As South Korea’s ongoing efforts at regulating cryptocurrency continues, a top financial services official said DeFi (decentralized finance) businesses need legal review before they are officially recognized as providers of financial services such as loan-for-consumption.
- At the National Assembly’s annual review, lawmaker Oh Gi-hyoung, member of the National Policy Committee, asked Jeong Eun-bo, Korea’s Financial Supervisory Service (FSS) governor, how DeFi businesses such as virtual asset banks will be regulated. Oh pointed out that Delio, a South Korean virtual asset lending company, has an accumulated deposit of 2 trillion Korean won (about US$1.67 billion) — and requested preemptive measures against possibilities of a bank run.

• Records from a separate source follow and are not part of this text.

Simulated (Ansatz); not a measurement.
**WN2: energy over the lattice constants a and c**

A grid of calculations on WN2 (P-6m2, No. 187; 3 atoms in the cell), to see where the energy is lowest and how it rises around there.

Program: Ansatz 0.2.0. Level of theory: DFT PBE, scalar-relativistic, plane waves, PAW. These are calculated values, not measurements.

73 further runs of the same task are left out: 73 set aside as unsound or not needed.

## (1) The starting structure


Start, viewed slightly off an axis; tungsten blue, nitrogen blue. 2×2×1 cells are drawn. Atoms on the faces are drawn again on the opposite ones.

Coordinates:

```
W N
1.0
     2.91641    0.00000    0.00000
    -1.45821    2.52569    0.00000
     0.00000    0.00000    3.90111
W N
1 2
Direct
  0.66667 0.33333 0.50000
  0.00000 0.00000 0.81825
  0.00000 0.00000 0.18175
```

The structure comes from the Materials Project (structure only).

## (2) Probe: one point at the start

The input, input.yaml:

- Jeong responded that authorities are currently able to review and manage the virtual asset storage and management services, after the revised Act on Reporting and Use of Certain Financial Information required those services to register under the Financial Intelligence Unit (FIU).
- In regard to classifying DeFi in line with existing financial services, the FSS governor said “a legal judgment is necessary to decide whether to accept [DeFi businesses] as a new branch of loan-for-consumption services,” as DeFi businesses provide virtual asset loans while virtual assets are not clearly classified under financial assets. He said the issue needs legal review because acknowledging DeFi as financial services could be misinterpreted as officially recognizing virtual assets as official currency.
- Meanwhile, South Korea, whose focus on blockchain has been mostly centered around cryptocurrency trading, is starting to show more interest in DeFi. In September, a DeFi service by the name of Donkey was launched by South Korean developers, who promised to enhance the scalability of domestic tokens within the global DeFi market. Currently, 13 businesses in virtual asset wallet, storage and management services have reported to the FIU to be registered as a legitimate virtual asset operator.